Transformers Are What You Do Not Need
In my previous article, “Deep Learning Is What You Do Not Need”, I explained that deep learning for time series is not the solution that most companies need even to consider; in this article, we delve deeper into more good reasons why transformers are not the solution that is effective for time series.
2024: GitHub repo Transformers_Are_What_You_Dont_Need is a colleciton of resources and models showing why transformers might not be the answer for time series forecasting and showcasing the best SOTA non transformer models
The article was published in June 2022 and was a rather prescient call. Since then, many scientific papers have shown that transformers are not the answer for time series forecasting.
In August 2022, a compelling research paper, "Are Transformers Effective for Time Series Forecasting?” was published by a collaborative team of researchers from the Chinese University of Hong Kong and the International Digital Academy (IDEA). This paper emerged as a significant contribution to the ongoing discourse in the field of time series forecasting, particularly regarding the usage of Transformer-based models.

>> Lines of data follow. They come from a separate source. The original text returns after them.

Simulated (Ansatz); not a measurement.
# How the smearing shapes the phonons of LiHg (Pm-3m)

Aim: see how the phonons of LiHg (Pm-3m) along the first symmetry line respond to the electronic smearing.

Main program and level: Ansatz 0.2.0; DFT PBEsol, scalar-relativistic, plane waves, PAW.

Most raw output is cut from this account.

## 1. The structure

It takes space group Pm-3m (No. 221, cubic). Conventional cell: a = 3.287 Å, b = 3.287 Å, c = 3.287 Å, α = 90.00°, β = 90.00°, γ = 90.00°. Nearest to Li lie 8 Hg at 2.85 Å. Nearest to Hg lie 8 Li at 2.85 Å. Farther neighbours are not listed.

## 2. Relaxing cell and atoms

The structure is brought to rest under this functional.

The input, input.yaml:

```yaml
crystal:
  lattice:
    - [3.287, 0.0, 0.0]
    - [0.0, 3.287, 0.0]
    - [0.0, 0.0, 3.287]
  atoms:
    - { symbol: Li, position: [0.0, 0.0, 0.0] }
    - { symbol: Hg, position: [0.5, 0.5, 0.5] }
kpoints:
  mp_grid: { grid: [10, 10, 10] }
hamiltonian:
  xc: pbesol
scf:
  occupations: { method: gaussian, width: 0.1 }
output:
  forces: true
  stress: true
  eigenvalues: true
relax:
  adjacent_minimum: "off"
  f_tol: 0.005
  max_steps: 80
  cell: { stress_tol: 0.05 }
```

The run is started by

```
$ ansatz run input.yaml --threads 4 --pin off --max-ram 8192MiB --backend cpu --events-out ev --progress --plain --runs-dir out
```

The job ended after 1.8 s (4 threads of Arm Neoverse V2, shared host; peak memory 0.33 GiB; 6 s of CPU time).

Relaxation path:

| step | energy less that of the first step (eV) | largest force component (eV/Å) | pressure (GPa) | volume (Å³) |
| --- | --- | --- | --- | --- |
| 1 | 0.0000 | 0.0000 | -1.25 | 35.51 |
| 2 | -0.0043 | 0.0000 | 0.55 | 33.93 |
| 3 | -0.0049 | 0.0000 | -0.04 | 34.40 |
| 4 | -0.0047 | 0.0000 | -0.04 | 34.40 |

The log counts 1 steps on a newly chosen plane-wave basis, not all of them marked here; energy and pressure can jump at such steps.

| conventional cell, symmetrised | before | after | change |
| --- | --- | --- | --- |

The study was conducted in response to a notable increase in the proposed solutions that utilised Transformers for long-term time series forecasting (LTSF). This trend in the research community has gained substantial momentum, with more and more researchers turning to Transformer-based models in their attempts to improve forecasting accuracy.
However, the researchers from the Chinese University of Hong Kong and IDEA questioned the validity of this growing research direction. They raised concerns about the efficacy of Transformers in the specific context of LTSF and challenged the assumption that these models were inherently suited to this task. Their work served as a critique and a call for reevaluation, urging the research community to scrutinise the evidence supporting the widespread adoption of Transformer models in time series forecasting.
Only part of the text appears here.